A small victory

We are sitting in Queenstown Airport and have a long wait for our flight to board, but it was better than sitting in a motel room or again experiencing downtown Queenstown, where they use $20 bills as napkins. It is like Aspen in that regard, or any resort town. They know you are passing through but once, and so have no compunctions about vacuuming your pockets as you leave any establishment. Our first day here last week I paid $38 for two pair of ordinary socks (about $30 U.S.) and was embarrassed to have done so. That was not unusual. A short ride from our motel resort to the airport was $20. $15 U.S.

Internet here at the airport is free and the signal is strong. That’s something. At Novatel, a hotel we stayed at last week on return from Milford Track, I inquired at the desk why our Internet had petered out that morning. They said they we had exceeded usage allowance. We had indeed listened to podcasts and done some email the night before, nothing more. They said we owed an additional $49.50 in addition to the $15 we had paid at the outset. It was taken from our credit card.

“Put it back,” I said.

She then retreated to a back room and emerged with three sheets of paper detailing our every move on the Internet. She said that the allowance was 5Mb or something like that.

“Nobody knows what that means. Nobody,” I said. “Give the money back.”

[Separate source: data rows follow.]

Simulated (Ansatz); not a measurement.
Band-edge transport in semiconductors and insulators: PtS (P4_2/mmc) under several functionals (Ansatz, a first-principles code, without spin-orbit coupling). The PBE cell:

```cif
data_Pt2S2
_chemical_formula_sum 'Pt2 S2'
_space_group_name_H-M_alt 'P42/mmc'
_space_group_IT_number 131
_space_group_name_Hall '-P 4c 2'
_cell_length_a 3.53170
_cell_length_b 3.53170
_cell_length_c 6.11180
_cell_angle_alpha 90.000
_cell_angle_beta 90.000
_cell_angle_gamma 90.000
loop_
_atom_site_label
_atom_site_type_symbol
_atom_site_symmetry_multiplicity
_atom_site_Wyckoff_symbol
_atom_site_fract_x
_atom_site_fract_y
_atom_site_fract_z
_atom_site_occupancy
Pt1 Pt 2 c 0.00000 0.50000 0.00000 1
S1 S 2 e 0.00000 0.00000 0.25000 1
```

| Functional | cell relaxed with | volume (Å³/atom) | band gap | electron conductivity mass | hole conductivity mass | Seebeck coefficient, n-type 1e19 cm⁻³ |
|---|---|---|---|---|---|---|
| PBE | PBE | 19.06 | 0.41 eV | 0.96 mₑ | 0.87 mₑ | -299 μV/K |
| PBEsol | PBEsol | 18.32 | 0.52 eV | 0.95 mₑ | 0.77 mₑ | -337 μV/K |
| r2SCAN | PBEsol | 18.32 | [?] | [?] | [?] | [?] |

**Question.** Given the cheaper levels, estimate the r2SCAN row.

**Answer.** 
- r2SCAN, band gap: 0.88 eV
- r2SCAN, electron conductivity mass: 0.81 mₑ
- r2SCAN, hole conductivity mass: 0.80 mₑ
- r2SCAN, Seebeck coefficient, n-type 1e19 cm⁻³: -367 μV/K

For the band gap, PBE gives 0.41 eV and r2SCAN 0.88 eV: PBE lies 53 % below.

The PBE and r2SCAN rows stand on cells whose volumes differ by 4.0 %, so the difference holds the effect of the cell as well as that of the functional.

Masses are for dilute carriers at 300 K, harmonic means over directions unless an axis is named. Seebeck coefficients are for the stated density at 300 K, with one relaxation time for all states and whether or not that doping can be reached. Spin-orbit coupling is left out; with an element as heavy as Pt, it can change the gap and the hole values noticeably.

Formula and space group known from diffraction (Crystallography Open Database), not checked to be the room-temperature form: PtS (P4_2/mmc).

She retreated again, this time to speak with her supervisor. People here are very nice, so I assume her supervisor was too, and a wimp to boot. He or she did not emerge, and the clerk did and said they would drop the $49.50 charge. ($37.50 U.S.)

As they should. If they don’t warn us about such things, they should back off. But it is interesting. The coffee shop next to the hotel has wifi and it is a strong signal and they allow all customers unlimited usage. It’s a cost of being in business these days, like electricity. I downloaded podcasts there as we drank our coffee so as to avoid more Novatel charges. But broadband is a utility these days. We all use it, need it, expect it. Novatel has got the old capitalist enclosure thing going. Once inside their gate, everything costs extra.

OK. I did ask her if they also charged for electricity delivered to the room. She picked up my sarcasm.

But this is classic rent seeking behavior, to take something that already exists, make no improvements or add any value, and convert it to a profit center. That’s all Verizon or anyone does, rent seeking. They need monopoly-like environs to get away with it, which is why everything in our economy these days is sold by some virtual monopoly somewhere.

If enough assholes like me come through Novatel, they’ll stop doing that. My wife says I should be nicer to clerks and such, and that’s true except that part of their job is to deflect heat from those who make decisions like reaming people’s asses for mere bandwidth. So part of her job to is to endure the heat that rightly belonged to her cowardly supervisor.

The American FCC recently classified Internet service as a utility, which has elicited howls of protest from the stuck pigs of the broadband industry. Their bought legions in Congress will work to overturn that decision. It ain’t over by any stretch. But there is that small victory, like mine.